Thank you for reaching out to us!

Our 3D object tracking algorithms depend on the objects attributes and the parameters you set.

When using our internal models, we know the detected sub-classes and have picked & tuned algorithms accordingly.
But when using custom models (as described in zed-sdk/object detection/custom detector/cpp/tensorrt_yolov5-v6-v8_onnx_internal at master · stereolabs/zed-sdk · GitHub for example), you’ll have the possibility to influence the tracking with the CustomObjectDetectionProperties in the CustomObjectDetectionRuntimeParameters.

Internally we use a combination of 2D matching (using the image only) and 3D matching (using the 3D bounding box) for the association between the current visible object and the tracked ones.

For the attribute tracked, we track the position, dimensions and velocities of the object to better represent the actual state of the tracked object.

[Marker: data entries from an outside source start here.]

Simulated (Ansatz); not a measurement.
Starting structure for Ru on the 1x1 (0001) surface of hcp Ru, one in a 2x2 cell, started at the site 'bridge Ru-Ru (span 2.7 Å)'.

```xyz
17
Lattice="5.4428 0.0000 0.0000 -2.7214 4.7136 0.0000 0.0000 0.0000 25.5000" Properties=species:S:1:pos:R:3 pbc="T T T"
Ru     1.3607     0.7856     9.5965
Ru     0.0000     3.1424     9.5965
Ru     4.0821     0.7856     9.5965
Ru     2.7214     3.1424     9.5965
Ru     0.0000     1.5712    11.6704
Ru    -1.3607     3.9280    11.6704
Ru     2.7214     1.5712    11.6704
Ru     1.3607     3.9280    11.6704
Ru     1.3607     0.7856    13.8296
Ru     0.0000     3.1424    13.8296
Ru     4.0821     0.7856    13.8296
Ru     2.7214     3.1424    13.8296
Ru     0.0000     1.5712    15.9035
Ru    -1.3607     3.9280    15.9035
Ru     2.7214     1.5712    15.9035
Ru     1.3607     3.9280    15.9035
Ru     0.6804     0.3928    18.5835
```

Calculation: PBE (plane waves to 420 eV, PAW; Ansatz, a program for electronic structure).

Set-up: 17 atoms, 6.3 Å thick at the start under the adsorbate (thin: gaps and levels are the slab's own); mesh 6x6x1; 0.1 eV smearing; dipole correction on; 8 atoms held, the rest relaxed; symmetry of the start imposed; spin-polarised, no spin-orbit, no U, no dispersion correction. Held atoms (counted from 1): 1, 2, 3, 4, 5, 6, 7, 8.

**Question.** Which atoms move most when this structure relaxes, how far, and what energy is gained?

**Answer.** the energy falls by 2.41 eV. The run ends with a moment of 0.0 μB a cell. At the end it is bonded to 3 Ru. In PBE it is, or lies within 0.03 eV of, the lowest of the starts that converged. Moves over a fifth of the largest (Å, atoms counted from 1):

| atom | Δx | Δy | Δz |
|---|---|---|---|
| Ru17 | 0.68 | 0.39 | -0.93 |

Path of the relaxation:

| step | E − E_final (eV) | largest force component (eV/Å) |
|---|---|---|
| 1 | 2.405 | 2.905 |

I hope this clarifies your question!

Thanks! A quick follow-up question: for getting the 3D bounding box, is the ZED just taking the 2D bounding box pixel coordinates and getting their physical 3D coordinates using the point cloud/depth map?

You’re welcome!

Yes, we rely on a smart use of the depth estimation to get the 3D information from the 2D bounding box

@LuckyJ Hi! When you say the ZED SDK internally uses 2D matching and 3D matching for data association, do you mean that ZED SDK “predicts” where the current 2D bounding box and 3D bounding box will be at in the next frame, and matches it with what is actually observed in the next frame?